CHICAGO--Peter Chernin and Tim Armstrong, top executives in the online video market, reiterated their belief that increasingly valuable branded content will continue to drive the online video market for the foreseeable future. In separate keynote appearances here at the INTX cable industry trade show, the head of The Chernin Group and the chief executive of AOL explained that the market for online video will continue to grow as more people around the globe connect to the Internet and video creators continue to churn out more quality content.
"Every consumer in America is now an aggregator," explained Peter Chernin, CEO of The Chernin Group, which last year formed a $500 million joint venture with AT&T (NYSE: T) called Otter Media to specifically target the online video market. Late last year Otter Media purchased YouTube video network Fullscreen for around $250 million--an indication of the importance of online video content creation and distribution.
Chernin explained that there are now a wide range of companies supplying content into the online video space, including Facebook (NASDAQ: FB), Twitter, AOL, Snapchat and others--a marked difference from several years ago, when YouTube ruled the space largely unopposed. "What you are seeing now is an enormous amount of content," Chernin said, adding that users are now in a position to pick and choose what kinds of content they want to watch, and where they want to watch it.
And that online video competition will likely spread across the globe, Chernin said. He pointed to investments his company is making in markets like India and Indonesia--he said that India will in the next few years surpass China as the world's most populous market, while Indonesia will soon pass the United States in terms of the number of Internet users. Both markets, he said, represent major opportunities for advertisers looking to connect with potential customers online.
Tim Armstrong, a former Google (NASDAQ: GOOG) executive who has served as AOL's CEO since 2009, said that his company spent "tens of millions of dollars" on original video content last year, and plans to continue to do so. He said the company's top three original shows have reached around 15 million viewers--and he said that number could blossom to 150 million as more users around the world get connected to the Internet through smartphones and other devices.

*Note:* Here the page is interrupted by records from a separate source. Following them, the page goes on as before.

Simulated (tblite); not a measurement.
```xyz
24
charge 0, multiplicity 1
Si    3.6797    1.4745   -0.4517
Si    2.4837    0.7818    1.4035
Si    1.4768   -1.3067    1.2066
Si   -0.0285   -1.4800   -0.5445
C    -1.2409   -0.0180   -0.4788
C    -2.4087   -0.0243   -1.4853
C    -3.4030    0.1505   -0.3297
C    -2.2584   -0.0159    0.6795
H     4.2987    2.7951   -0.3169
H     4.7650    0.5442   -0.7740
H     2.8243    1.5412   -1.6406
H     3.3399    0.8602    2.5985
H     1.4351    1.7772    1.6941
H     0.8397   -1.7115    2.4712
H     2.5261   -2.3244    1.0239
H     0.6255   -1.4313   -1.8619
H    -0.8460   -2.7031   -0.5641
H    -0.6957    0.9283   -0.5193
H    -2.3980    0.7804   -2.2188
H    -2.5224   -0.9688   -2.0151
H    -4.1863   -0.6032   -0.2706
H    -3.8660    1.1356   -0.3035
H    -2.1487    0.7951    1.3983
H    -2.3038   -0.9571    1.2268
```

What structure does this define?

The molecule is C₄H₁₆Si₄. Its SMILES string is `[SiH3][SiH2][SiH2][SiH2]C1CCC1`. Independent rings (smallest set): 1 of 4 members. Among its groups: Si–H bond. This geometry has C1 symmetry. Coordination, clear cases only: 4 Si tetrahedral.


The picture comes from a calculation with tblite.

Indeed, AOL just last month announced its 2015 lineup of original video programming as part of online video's NewFronts. AOL's "Content 365" strategy includes content from "A-list talent" including Steve Buscemi, Ryan Duffy, James Franco, Kevin Jonas, Sarah Lane, Jared Leto and others. AOL boasted that it now counts over 1 million premium videos in its library, and that 50 percent of its traffic now comes from mobile devices. Last year, the company said its 2014 slate of 16 original shows garnered a total of roughly 200 million views.
"I refer to this [phone] as a cable box in my pocket," Armstrong said of his iPhone. He predicted that the value of video content will continue to rise, as will the prices advertisers pay to show their ads to online video users.
However, Armstrong pointed out that the online video industry will likely pursue content and viewers in conjunction with the cable and broadcast TV markets. He pointed to the company's deal last week with NBCUniversal to share content and develop programming.
"I think there's going to be a massive fight for content," Armstrong predicted.